Any help on how to get started with this problem will be much appreciated.

Sincerely,
Dyampir

 

[tkhunny]

1) What an odd problem. Why bother with the 2D coordinates if everything is ON the x-axis?

2) What are you trying to do? I don't see your goal at all. None of your calculations included the 9 mass. Where is it?

3) How sure are you that you have reported the problem correctly? Perhaps the problem statement really says +3?

4) Try this: 24*(-8) + 36*(12) + 9*(x) = 69*(3)

In some circles, it would be called a "weighted average". It's one of the reasons calculus is cool. It can add up infinitely many masses!

 

[dyampir]

The problem is from "Technical Mathematics with Calculus (second edition"...chapter 25...section 4....problem #7. The instructions are to find the center of mass of each linear system.

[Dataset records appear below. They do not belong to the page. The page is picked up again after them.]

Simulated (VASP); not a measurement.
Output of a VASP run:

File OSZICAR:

The question: There is a mass of 24 at (-8,0) and a mass of 36 at (12,0). Find where a mass of 9 should be placed on the x-axis so that (3.0) is the center of mass. The answer in the back of the book is -11/3. **you were right about it being (3,0)**

I tried working it out the way you did below and I got -11/3.....I am totally not sure how you knew how to set up the problem. How did you know to multiply the 9 by x on the left......and then add it to the sum of "m" and multiply by 3 on the right? Sorry if this sounds stupid....I am an older female that went back to college and my teacher does NOT explain this stuff to good lol.

thank you so much for your quick response,

sincerely,
dyampir

 

[tkhunny]

I'm not real sure how to say it otherwise. If you want a center of mass, you must include all the mass. Leaving out the '9'-mass is simply out of the question.

 

[dyampir]

Thank you

Lol ok. I went back through and got the next problems right. It really helped to know that it is actually a weighted average.

Thank you so much again.

Dyampir